Workshop of Gian Lorenzo Bernini
Italian, 1598-1680


SN 5445, Terra cotta sculpture in the round, c. 1626

From "The Pages".

Bernini is to Baroque sculpture what Rubens is to Baroque painting. He dominated Roman art for 50 years. Favored by a series of Popes, Bernini directed work at St Peter’s, in Rome, starting when he was 26. (The most famous Baroque monument in the world is the arcade of St Peter’s.) He was also active in Paris.

At 28 he received the commission for two life-sized marble angels to adorn the high altar of San Agostino’s in Rome. Research has shown that this bozzetto, or model, may have been designed by Berrnini for guidance in carving those commissioned figures.

The composition is open, dynamic, & dramatic. The wings symbolize divine mission – here is a messenger from God. (Compare to Da Carton’s angelic messenger in Hagar and Ishmael.) There are deep cuts in the skirt and under the arms, causing the shadows which add texture and emphasize the spiraling line.

Like Rubens, Bernini employed many assistants for his grand projects. The actual execution of this “sketch” (& of the full-scale marble sculpture eventually made for the church) was given by Bernini to one of his best assistants, Giuliano Finelli, who was an important sculptor in his own right.

Clay is particularly suited to the making of models, as it is malleable – the artist can think, change, & create as he works. The presence of minerals in clay determines its color when baked, and the most usual color is reddish: terra cotta. Once baked, the piece can be enameled and fired. This piece is unfinished, and still bears finger prints on its back.

As with many such sculptures (and paintings intended as altar pieces), positioning of the finished work was an important part of its conception. This angel was meant to be viewed from below. To receive the full impact, to feel the flutter of draperies and the intense devotion shown on the angel’s face, kneel down and look up at it!
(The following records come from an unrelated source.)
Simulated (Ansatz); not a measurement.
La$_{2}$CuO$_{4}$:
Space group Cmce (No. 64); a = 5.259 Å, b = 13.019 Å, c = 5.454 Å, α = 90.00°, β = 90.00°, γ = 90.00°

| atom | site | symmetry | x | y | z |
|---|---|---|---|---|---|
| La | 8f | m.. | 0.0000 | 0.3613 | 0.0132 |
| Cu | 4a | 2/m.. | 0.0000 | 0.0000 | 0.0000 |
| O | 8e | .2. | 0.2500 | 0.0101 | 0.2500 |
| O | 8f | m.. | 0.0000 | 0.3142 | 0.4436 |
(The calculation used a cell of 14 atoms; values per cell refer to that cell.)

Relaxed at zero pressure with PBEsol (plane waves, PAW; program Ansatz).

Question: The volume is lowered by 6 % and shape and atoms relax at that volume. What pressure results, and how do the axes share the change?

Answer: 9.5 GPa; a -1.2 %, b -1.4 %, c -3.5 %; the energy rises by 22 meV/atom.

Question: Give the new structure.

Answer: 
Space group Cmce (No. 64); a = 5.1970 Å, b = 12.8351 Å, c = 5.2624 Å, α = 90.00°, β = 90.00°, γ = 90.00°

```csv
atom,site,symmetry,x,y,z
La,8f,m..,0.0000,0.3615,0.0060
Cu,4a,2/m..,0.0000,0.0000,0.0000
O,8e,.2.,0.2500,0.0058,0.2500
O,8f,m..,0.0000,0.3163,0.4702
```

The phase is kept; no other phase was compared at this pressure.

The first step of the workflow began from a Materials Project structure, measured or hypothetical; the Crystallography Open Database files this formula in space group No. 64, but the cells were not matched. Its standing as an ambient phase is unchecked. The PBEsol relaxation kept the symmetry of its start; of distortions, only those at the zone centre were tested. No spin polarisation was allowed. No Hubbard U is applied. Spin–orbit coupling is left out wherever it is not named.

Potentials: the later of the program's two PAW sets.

This work was studied at the Harvard University Art Museum and returned to us late in 1999. There, at the Strauss Center for Conservation, it was cleaned, received a test sampling of the clay, and was given an overall X-radiograph. According to Antony Sigel, Associate Conservator there, “The torso….appears to have been modeled from a slender mass of clay with a vertical grain, to which more clay was added to build out the form.” He adds, “This construction is not inconsistent with that employed in creating some of the Fogg Museum’s Bernini bozzetti.”

Museum Label:
Kneeling Angel
c. 1626

Artist: Giuliano Finelli (execution)
Italian, 1601 or 1602-1653, active in Rome and Naples

Artist: Gian Lorenzo Bernini (design)
Italian, 1598-1680, active in Rome and Paris

Terracotta, 6 1/2 x 10 1/2 x 6 1/2 in. (16.5 x 26.7 x 16.5 cm)

This small terracotta angel is a bozzetto, or study, for a large-scale marble sculpture that was designed for the high altar of the church of Sant'Agostino in Rome. The agitated drapery and sense of movement are typical of Bernini's works. His sweeping, dramatic style epitomized the High Baroque, and he was responsible for some of the most important sculptures and monuments of 17th-century Rome. Like his northern contemporary Peter Paul Rubens, Bernini required a large studio to handle his copious commissions. Though designed by Bernini, this piece was likely executed by one of his assistants, possibly Giuliano Finelli.